At present, underwater wireless optical communication (UWOC) is widely concerned in underwater communication because of its high transmission efficiency and excellent transmission capacity. For underwater acoustic communication, the transmission delay is large because of the limited bandwidth of sound wave in kilohertz frequency region. UWOC technology can achieve the data transmission rate of Gbit/s, while maintaining low transmission delay. In addition, UWOC can carry more data because of the shorter wavelength of light. However, light wave propagation in UWOC channel is affected by absorption, scattering and other factors. The absorption effect is irreversible, and the light energy is converted into other forms of energy, causing the signal to decay. In scattering, the direction in which each photon is emitted varies randomly, so that the energy captured by the receiver is reduced. In order to accurately evaluate the complex UWOC channel information, many scholars have studied the absorption, scattering and turbulence effects in different water areas and characterized these effects. This greatly improves the accuracy of UWOC channel modeling and channel estimation. However, due to the complexity of underwater environment, the channel state information estimated by traditional methods is usually not accurate enough and the recovered signals have high bit error rate (BER). Based on the above research, this paper designs a scheme of underwater optical communication channel estimation (CE) and signal detection (SD) aided by deep learning method.

This paper presents an end-to-end solution to the challenging CE and SD problems in UWOC systems using a deep neural network (DNN). Firstly, the scheme uses optical orthogonal frequency division multiplexing (OOFDM) system as the system model, and classical UWOC channel as the channel model. Then the DNN model is built according to the channel characteristics of UWOC and the DNN is trained off-line using the simulated data under different UWOC channels. The scheme combines CE and SD in UWOC system and uses DNN, and it can directly estimate and detect the transmitted signal. Finally, the performance of DNN scheme is compared with those of traditional methods including least squares (LS) and minimum mean square error (MMSE) in different water areas, and the influence of pilot number, cyclic prefix (CP) and transmission distance on the detection performance of DNN scheme in OOFDM system is discussed.
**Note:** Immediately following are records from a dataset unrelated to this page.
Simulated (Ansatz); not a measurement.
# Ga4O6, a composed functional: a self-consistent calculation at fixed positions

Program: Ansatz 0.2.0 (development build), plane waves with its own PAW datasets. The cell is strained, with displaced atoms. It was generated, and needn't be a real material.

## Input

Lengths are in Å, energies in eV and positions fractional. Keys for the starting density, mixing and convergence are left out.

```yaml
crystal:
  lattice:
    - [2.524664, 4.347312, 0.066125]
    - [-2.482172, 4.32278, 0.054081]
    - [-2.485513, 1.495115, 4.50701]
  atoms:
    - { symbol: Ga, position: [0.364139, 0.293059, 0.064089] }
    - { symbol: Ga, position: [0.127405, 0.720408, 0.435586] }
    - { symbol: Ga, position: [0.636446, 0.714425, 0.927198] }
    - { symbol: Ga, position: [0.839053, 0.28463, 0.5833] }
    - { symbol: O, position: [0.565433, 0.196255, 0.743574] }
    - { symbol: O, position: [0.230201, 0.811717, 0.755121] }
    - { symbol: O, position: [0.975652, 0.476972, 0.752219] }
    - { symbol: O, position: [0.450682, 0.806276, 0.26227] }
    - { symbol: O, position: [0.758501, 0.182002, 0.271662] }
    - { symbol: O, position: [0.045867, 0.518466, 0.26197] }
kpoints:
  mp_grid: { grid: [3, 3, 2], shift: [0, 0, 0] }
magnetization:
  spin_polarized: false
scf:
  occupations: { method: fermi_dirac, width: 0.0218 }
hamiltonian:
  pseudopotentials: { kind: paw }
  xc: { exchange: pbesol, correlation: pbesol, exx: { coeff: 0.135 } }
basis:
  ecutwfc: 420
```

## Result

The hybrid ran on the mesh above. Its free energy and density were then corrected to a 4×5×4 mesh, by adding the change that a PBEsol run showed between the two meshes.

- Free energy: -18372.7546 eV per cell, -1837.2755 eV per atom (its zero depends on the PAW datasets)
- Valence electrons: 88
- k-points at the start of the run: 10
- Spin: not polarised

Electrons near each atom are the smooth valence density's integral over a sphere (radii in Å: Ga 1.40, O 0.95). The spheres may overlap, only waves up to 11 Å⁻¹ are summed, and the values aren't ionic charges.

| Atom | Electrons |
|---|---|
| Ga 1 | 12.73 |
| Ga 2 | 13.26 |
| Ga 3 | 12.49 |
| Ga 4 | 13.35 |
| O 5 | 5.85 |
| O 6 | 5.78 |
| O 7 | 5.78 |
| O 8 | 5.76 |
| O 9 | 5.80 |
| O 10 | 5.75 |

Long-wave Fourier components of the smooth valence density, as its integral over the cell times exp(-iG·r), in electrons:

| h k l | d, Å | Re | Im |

In this paper, the following simulations are carried out to prove the performance of the proposed DNN method CE and SD scheme. The DNN model proposed is trained and tested using two types of water body data, and the BER performance of DNN under different signal-to-noise ratios (SNRs) is compared with those of traditional LS and MMSE estimation methods. When the number of pilots is 64, the BER performance of the proposed DNN method is better than that of the traditional LS method and comparable to that of the MMSE method. However, when the pilot number is reduced to 8, in order to improve the spectral efficiency, the performance of the MMSE method is significantly reduced, and the performance of DNN method is better than those of the two traditional methods (Fig. 5). In OOFDM system, CP is usually added to eliminate the inter-symbol interference, but it also increases the bandwidth and energy loss. In the following simulation, we remove CP and compare the performance of DNN method with traditional methods in different water areas. The simulation results show that the traditional LS and MMSE methods cannot evaluate the channel effectively any more, while the DNN method is still effective (Fig. 6). In the underwater environment, with the increase of the transmission distance, the energy loss of the optical signal is caused by the absorption and scattering effects. In order to characterize the performance of the DNN method at different transmission distances, the transmission distance is set to 12 m and 15 m respectively in simulation. When the transmission distance is 12 m, the performance of DNN method is much better than LS method but slightly worse than MMSE method. When the transmission distance is 15 m, the DNN method outperforms the MMSE method (Fig. 7). It is shown that DNN-based CE and SD scheme has high research value in long-distance UWOC.

In this paper, a CE and SD scheme of OOFDM system based on DNN is designed for UWOC system. After the DNN model is trained off-line under several classic water types, it can be deployed in OOFDM system to estimate and restore the received signal. Simulation results show that the DNN method presented in this paper performs well in CE and SD under different UWOC channels. In addition, DNN method has advantages in detection accuracy, and it is also more robust in comparison with traditional LS and MMSE methods. The DNN model is proven powerful in dealing with CE and SD in UOWC system. The proposed method is a new approach to studying CE and SD in UWOC, and its feasibility is verified by simulation.